Government policies are attempting to increase investment and innovation within the technology sector. While on work experience Ava Gaule (Yr12 student) from Aylesbury High School explored what policies the UK, China and USA have implemented to drive innovation.  

Innovation is a critical part of the advancement of technology, and it also drives advances in other industries such as renewable energy and artificial intelligence. The long term benefits seen from the development of technology can not be overstated, the main advantage being an increase in productivity, but external benefits to the environment through more sustainable production are also significant, e.g: the development of solar panels, mobile phones, and the internet. In order to fund this innovation, investments must be made either from the government, or from private companies; government policies can be used to encourage this investment. Governments can subsidise industries or can implement tax relief within sectors to encourage investment. 


The UK


March 2023, the Chancellor of the Exchequer in the UK announced a £3.5 billion funding plan, in hopes that it will boost the UK within the science and technology industry. This statement was complemented by £370 million in both funding and projects. These initiatives not only aim to finance startups within the science and technology industry while encouraging investment in research and development (R&D), but it should also secure the UK’s position as a growing economy through providing high skilled job opportunities, and by presenting the UK as a strong competitor in the global tech sector. There has also been a £100 million investment plan into 26 R&D projects in Glasgow, Greater Manchester and West Midlands, supporting major cities to compete in research and innovation worldwide. R&D tax relief is one policy the UK is using to encourage investments, corporation tax relief is given for those working on innovation within science and technology and allows lower cost of production leading to greater reinvestment within businesses, driving innovation and making the UK technology industry internationally competitive. By supporting start up companies, which would normally have limited funds and resources, there are greater incentives to enter the market while allowing pre-existing small and middle enterprise (SMEs) to compete with larger companies in the industry; the greater number of businesses within a market, allows a greater flow of ideas and innovation, it can also prompt innovation by having high competition, as businesses attempt to differentiate themselves from competitors.

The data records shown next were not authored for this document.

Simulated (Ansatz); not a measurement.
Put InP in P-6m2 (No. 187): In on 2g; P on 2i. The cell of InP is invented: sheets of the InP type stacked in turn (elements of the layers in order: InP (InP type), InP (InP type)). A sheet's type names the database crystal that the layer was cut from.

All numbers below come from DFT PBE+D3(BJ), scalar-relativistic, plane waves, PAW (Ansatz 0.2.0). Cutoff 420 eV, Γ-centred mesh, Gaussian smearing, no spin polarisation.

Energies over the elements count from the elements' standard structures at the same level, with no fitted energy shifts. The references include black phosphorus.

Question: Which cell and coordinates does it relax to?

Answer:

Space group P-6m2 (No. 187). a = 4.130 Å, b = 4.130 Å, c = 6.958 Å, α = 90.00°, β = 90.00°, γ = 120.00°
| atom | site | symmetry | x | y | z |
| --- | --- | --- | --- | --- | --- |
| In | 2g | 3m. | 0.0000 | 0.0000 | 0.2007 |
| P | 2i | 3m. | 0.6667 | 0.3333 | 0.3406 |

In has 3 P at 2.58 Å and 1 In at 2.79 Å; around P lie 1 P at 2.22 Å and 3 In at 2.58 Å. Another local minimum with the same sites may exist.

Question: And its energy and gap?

The Inflation Reduction Act, which became active in January 2023, includes a number of policies. It provides incentives to reduce renewable energy cost and is encouraging foreign businesses, within the green energy sector, to shift investment and manufacturing to the USA. 


  • There are plans to supply $369 billion in both subsidies and tax credits in the next decade. Subsidies, such as the one currently on nuclear power plants, should increase the life spans of pre-existing plants, while also encouraging other energy companies to switch either investment or manufacturing to the USA. 
  • One of the policies include a minimum 15% tax on corporations with profits over $1 billion, which could damage the economy and the technology industry. Higher corporation tax means an increased cost of production, leading to lower innovation, however it should cut the federal budget deficit by $300 billion. 
  • Another policy is the methane tax, this tax is charged per tonne of methane that businesses produce, exceeding the threshold of 25,000 metric tons of carbon dioxide equivalent per year. For the year 2024, the charge will be $900/tonne and will increase for later years. This should incentivise businesses to switch to greener energy sources to avoid the tax and decrease their cost of production, a higher demand for this sustainable energy from larger businesses should help promote investment into greener technologies. 
  • With a large sum of the total spending going towards tax credits on renewable energy, consumers are better incentivised to purchase sustainable appliances and businesses are encouraged to invest in clean energy during manufacturing.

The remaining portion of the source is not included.